Two thousand of their sons later became a most outstanding example of faithful youth. The prophet Helaman led these young Lamanites into battle in defense of their new homeland. “They were exceedingly valiant for courage, and also for strength and activity; but behold, this was not all—they were men who were true at all times in whatsoever thing they were entrusted. Yea, they were men of truth and soberness, for they had been taught to keep the commandments of God and to walk uprighdy before him” (Alma 53:20–21). As they entered battle, “they did not fear death; and they did think more upon the liberty of their fathers than they did upon their lives; yea, they had been taught by their mothers, that if they did not doubt, God would deliver them” (56:47).
A particularly dangerous situation developed for the Nephites in about 35 BC when many of their numbers defected to the Lamanites who were preparing an attack (Hel 4:4,11–13). With the help of these dissenters, the Lamanites were able to capture even the Nephite homeland of Zarahemla. Recognizing that iniquity was the true cause of the Nephite crisis, Nephi and Lehi, the sons of Helaman, launched an effort to convert their own people to the gospel. Beginning in the land Bountiful at the north, they preached among all the Nephites and eventually to the Lamanites who were still occupying Zarahemla. As the people responded and repented, prosperity returned (Hel 4:14–15).
In 30 BC, Nephi and Lehi next turned their attention to the main body of Lamanites in the land of Nephi, and thousands were converted. Even Nephite dissenters who had joined the Lamanites were converted back to their own people “to repair unto them the wrongs which they had done” (Hel 5:16–19). As both the Nephites and the Lamanites began living the gospel more fully, peace prevailed and barriers to communication between the two peoples disappeared (6:7). These conditions undoubtedly allowed an even further mixing of the Nephites and Lamanites.
Following the preaching of Nephi and Lehi, most of the Lamanites had become converted, “insomuch that their righteousness did exceed that of the Nephites” (Hel 6:1). In fact, “there were many of the Nephites who had become hardened and impenitent and grossly wicked, insomuch that they did .reject the word of God” (v 2). Significantly, Lamanites went down to the Nephite homeland in Zarahemla “and did declare unto the people of the Nephites the manner of their conversion, and did exhort them to faith and repentance And many did preach with exceedingly great power and authority, unto the bringing down many of them into the depths of humility, to be the humble followers of God and the Lamb” (vv 4–5).

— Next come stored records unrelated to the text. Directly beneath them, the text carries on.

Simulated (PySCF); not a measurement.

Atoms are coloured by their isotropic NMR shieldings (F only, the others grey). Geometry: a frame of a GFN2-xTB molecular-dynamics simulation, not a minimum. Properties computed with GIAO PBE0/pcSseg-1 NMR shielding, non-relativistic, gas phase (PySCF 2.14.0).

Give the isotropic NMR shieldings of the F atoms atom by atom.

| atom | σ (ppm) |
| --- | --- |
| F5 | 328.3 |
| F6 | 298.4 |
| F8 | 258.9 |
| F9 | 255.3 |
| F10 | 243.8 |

In the midst of the prosperity which followed this period, many of the people became so attached to worldly things that they were even willing to kill for material gain. Consequently, the murderous band established by Kishkumen and Gadianton flourished among both the Nephites and Lamanites.
When the Lamanites found that there were robbers among them they were exceedingly sorrowful; and they did use every means in their power to destroy them off the face of the earth . . . the Lamanites did hunt the band of robbers of Gadianton; and they did preach the word of God among the more wicked part of them, insomuch that this band of robbers was utterly destroyed from among the Lamanites. (Hel 6:20, 37)
The Nephites, on the other hand, tolerated the robbers and “did build them up and support them” allowing them to spread their influence throughout the land, and even to “obtain the sole management of the government” (Hel 6:38–39).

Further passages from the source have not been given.